Theater Space & Jewish Community (Ari Roth at the DCJCC)

dcjcc

The unfolding and painful story about Ari Roth at the Washington D.C. JCC (DCJCC) touches upon basic points of interest to (Jewish) political philosophy. What is a community? How are communities formed, negotiated, and re-negotiated in relation to movement between a mainstream and a margin? What is a consensus and how do the terms of a consensus shift over time? What are the responsibilities of community directors in striking a balance between the various conflicting parties to the community? To use the terminology of J.Z. Smith, is a (Jewish) community a “locative” thing predicated on a sense of place (and the limits imposed by place)? Or is it “utopian,” a non-space based on the principled violation, transgression, and transcendence of those very defining limits Let’s keep in mind that a JCC “is” not the community. It only “represents” the community and the “community interest,” broadly conceived. It’s just a building, one community structure among other community structures such as synagogue, university programs, or art venues.

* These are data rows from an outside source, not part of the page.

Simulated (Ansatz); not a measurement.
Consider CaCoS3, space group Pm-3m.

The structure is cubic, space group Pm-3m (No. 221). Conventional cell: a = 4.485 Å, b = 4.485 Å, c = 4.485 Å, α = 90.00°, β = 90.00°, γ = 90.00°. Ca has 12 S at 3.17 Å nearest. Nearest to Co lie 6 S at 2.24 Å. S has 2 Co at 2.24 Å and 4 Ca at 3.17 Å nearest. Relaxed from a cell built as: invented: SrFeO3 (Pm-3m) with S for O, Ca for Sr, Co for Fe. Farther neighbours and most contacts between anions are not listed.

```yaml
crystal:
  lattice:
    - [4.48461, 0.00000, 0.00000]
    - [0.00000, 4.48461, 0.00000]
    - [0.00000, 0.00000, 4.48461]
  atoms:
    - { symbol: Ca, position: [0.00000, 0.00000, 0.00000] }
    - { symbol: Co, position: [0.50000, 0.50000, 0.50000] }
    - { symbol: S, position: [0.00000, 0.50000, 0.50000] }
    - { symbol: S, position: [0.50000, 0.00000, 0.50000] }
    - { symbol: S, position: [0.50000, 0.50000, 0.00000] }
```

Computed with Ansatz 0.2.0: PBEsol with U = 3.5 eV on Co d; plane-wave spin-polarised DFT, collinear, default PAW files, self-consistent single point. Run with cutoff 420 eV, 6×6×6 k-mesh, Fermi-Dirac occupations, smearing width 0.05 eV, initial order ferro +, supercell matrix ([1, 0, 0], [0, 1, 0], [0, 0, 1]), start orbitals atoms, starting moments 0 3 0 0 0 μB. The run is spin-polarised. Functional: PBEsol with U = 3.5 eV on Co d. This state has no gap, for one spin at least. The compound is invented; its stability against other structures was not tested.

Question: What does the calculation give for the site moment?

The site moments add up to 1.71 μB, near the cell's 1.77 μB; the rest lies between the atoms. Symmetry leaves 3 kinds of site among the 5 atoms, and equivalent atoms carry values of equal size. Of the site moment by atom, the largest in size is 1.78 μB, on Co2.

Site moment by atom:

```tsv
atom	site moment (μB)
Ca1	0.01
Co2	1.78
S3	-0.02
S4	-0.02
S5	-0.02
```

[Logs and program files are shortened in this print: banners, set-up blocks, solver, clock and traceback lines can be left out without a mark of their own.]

The primary category error in these kinds of arguments about the kind of mainstream community space represented by a JCC or a synagogue or a campus Hillel would be to absolutize and freeze a community norm, on the one hand. It would be just as wrong to absolutize and make sacred the right to push and press those norms, on the other hand. A general rule of thumb: the more outrage, the more censure, the more self-righteousness with which a position gets articulated, the more it’s more likely that something is badly amiss about the position taken, or about the way in which the position is being taken and pushed. That none of this is easy or black and white is indicated by Roth himself.

If you look at the history of modern art, there’s a proud space for secessionist movements; an avant-garde breaks from the mainstream institution of an art academy or academy style in order to pursue its own vision. In this light, I’m posting here  a very interesting and informative interview with Roth about his work at Theater J, and about politically engaged theater, and his recent firing by the DCJCC where the Theater is located. I cannot help but think this firing represents a terrible loss. But I have a hard time mustering the kind of outrage about alleged censorship in the Jewish community, with which the story’s getting played out in the press and on social media networks. My guess here is that Roth leaving the DCJCC had been long in the works and that it was Roth who chose to leave by making the greatest possible dramatic impression.

My takeaways from the interview are five:

[1] Roth did remarkable work creating a creative, open, and nurturing space for collaboration and dialogue around difficult subject matter. (A friend with some inside knowledge informs me that last year there were attempts by some donors to withhold funding to the DCJCC and establish ideological litmus tests, but that the DCJCC pressed back and that Roth had the Executive Director’s support in those earlier collisions)

[2] At what point is enough enough? After the Gaza war this summer, there was deep reluctance to stage programs relating to Israel. The executive directors at the JCC wanted a quieter year (these are Roth’s words, which I’ve also heard from D.C. friends), whereas Roth chose to end the relationship with high drama.

[3] There were institutional and personnel pressures at work that had little to do with staging Israel and Palestine per se. Roth wanted a seven year season and the executive directors scotched one play that Roth himself was writing.

[4] From the interview, it is possible to conclude that this story may in fact have nothing to do with rightwing donors pressuring leftwing Jews. (Even if this is the way Roth explained it in his remarks here at the New York Times, where the issue was described in terms of politics and donor pressure).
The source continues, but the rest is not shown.